For parents, the chance to provide an excellent education for their children is a key promise of the American Dream. Figuring out whether the school your child attends measures up to that dream can be tricky, though. In areas where parents can choose between public charter schools, traditional public schools and private schools, the complications multiply. Recognizing which schools are succeeding becomes even more important, and more difficult.
Studying data on school performance gives a picture of how students at the school perform on standardized tests. Although such information is valuable, parents should realize it paints only a partial picture of a school's character.
The Change of Address website, a resource for families moving to new areas, provides a good list of sites for obtaining data on school performance, including these, which are free:
PSK12.com, a free site that shows data from the "School Report Cards" issued by each state's education department.

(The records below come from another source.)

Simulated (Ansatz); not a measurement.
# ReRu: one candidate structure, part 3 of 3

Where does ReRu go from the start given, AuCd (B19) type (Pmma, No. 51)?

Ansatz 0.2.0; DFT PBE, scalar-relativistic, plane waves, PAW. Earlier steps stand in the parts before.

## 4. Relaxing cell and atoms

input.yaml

GreatSchools.org, a comprehensive database of information on schools throughout the nation, along with helpful tips for parents.
Schooldigger.com, which offers customizable searches of U.S. schools.
"Take the time to make appointments with the principals of area schools and visit them yourself," the site suggests. "This will give you the opportunity to see the conditions of the school yourself and to ask the questions that are most important to you." And ask for referrals: "Whether it is new co-workers or family, ask about their knowledge of the schools in the areas you are considering. You may be surprised with the information that you can collect from the people right around you," Change of Address recommends.
A thorough guide for parents seeking excellence in education is available through The Center for Research on Evaluation, Standards & Testing, a research unit of the University of California Los Angeles (UCLA).
The report identifies features of a good school that don't show up in test data, including:
Strong and professional administrators and teachers, with high morale.
A safe, clean, caring and well-organized school environment.
A high level of parent and community involvement and support.
Teachers who maintain high expectations, maintain good discipline and teach students how to learn through challenging assignments that clearly relate to the subject and other lessons being taught.
Strong emphasis on science, math, history, geography, English and the arts.
Athletic program kept in proper relation to academics.
A social and academic climate that gives students a strong feeling of belonging and pride; a sense of being wanted and nurtured.
A well-stocked library with up-to-date books appropriate for the age and interest level of the students.
Concern for overall achievement of students, shown by making assessment integral to school programs. Teachers don't teach to the test but ensure that concepts and skills reflecting the goals of assessments are taught.
Strong community ties, with community leaders sharing talents and experience, thereby projecting positive images and serving as role models.
"When your child enters a school, it represents a commitment on the part of both you and the child, and gives a vote of confidence to the school that you believe it will do its best," UCLA's report said. "The education of your child is above all a cooperative effort that involves the schools, teachers, parents and the community."